Impulse response of Butterworth filter

Specific Domains Signal and Image Processing
1

In the following code example, a 6th-order Butterworth filter is defined over 4-50 Hz and the frequency response plotted. How to use DSP.jl to compute the corresponding zero-phase filter time response?
Using filt(fil,ht1) in code example below, it seems to provide the minimum-phase response, while the workaround using ifft and fftshift outputs what I expect but it is rather convoluted.

using DSP, FFTW, Plots

fs = 1000; Δt = 1.0/fs; # sampling frequency [Hz] amd period [s]
fc1, fc2 = 4, 50;  # low-cut / high-cut frequencies [Hz]
order = 6; # Butterworth filter order
fil = digitalfilter(Bandpass(fc1,fc2,fs=fs), Butterworth(order));
Hf = freqz(fil,0:1:200,fs);  # 0-200 Hz response
plot(20*log10.(abs.(Hf)),title="Frequency Response", label="Butterworth 6th order (4-50 Hz)",
     xlabel="Frequency [Hz]", ylabel="Amplitude [dB]")

n = 500;
t = Δt * vec(-n÷2:n÷2-1);

# minimum phase impulse response?
ht1 = [1.0; zeros(n-1,1)];  # impulse at time 0
ht1 = filt(fil,ht1)
ht1 = [zeros(n÷2,1); ht1[1:n÷2]]
plot(t, ht1, title="Impulse Response", label="Min-phase (4-50 Hz)")

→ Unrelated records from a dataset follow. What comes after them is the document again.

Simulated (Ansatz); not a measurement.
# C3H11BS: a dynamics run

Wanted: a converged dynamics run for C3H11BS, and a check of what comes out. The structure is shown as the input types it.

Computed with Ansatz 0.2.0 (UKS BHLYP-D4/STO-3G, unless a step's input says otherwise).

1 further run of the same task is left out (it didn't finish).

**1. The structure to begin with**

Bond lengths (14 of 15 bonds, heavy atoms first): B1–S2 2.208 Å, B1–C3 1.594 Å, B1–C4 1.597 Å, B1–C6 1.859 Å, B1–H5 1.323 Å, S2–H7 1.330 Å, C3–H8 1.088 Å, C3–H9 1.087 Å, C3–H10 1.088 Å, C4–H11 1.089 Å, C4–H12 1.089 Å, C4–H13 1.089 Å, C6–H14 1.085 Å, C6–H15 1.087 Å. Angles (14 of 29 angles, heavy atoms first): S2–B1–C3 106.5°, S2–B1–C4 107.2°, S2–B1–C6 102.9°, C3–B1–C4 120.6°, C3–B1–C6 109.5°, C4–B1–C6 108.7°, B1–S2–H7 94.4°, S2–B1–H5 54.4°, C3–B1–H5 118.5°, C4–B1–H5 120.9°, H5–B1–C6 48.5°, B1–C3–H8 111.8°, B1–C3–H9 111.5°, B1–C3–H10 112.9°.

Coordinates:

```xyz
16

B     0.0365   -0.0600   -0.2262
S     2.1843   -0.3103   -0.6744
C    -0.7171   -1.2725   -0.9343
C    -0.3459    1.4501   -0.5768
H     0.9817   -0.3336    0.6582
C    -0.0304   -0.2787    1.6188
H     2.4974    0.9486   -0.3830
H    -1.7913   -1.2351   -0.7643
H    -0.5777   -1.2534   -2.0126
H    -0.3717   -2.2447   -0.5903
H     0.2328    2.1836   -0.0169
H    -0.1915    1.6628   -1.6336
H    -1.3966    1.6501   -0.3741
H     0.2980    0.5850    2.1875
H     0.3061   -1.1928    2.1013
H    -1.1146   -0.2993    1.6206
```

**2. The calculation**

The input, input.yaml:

# 0-phase filter time response (using ifft)
ht0 = fftshift(ifft(fftshift(abs.(freqz(fil,-n÷2:n÷2-1,fs)))));  # over -250 to +250 Hz
plot(t, real.(ht0), title="0-phase filter Time Response", label="Zero-phase (4-50 Hz)",
     xlabel="Time [s]", ylabel="Amplitude")

Butterworth_6th_order_4_50Hz_frequency_response

Butterworth_6th_order_4_50Hz_min_phase_impulse_response

Butterworth_6th_order_4_50Hz_zero-phase_time_response

Thanks in advance.

2 Likes
2

Try constructing an order-3 filter and then apply it with filtfilt. This doubles the order while making the filter zero phase.

3

@mgkuhn, thank you for the feedback. I did not succeed in making DSP filtfilt to work in this case. However, the same principle of filtering in two-passes and flipping in time the first filter output, works if done manually:

t = Δt * vec(-(n-1):n-1);
ht = [zeros(n-1,1); 1.0; zeros(n-1,1)];  # impulse at time 0
fil3 = digitalfilter(Bandpass(fc1,fc2,fs=fs), Butterworth(3));
ht3 = filt(fil3,ht)
ht6 = filt(fil3, reverse(ht3, dims=1))

This approach seems to be more restrictive (even filter order) than the workaround using ifft and fftshift. But I am not a DSP expert, just an interested user. The documentation for DSP.jl would benefit from more examples.

4

Works fine for me (Julia v1.5.3, DSP v0.6.9):

using Plots
using DSP

fs = 1000; Δt = 1.0/fs; # sampling frequency [Hz] amd period [s]
fc1, fc2 = 4, 50;  # low-cut / high-cut frequencies [Hz]
fil3 = digitalfilter(Bandpass(fc1,fc2,fs=fs), Butterworth(3));
n = 500;
ht = [zeros(n-1,1); 1.0; zeros(n-1,1)];  # impulse at time 0
y = filtfilt(fil3, ht);
plot(y)

imp

1 Like
5

Looks good. I had only tested filtfilt with an impulse on first sample: ht = [1.0; zeros(n-1,1)], which seems to chop the signal.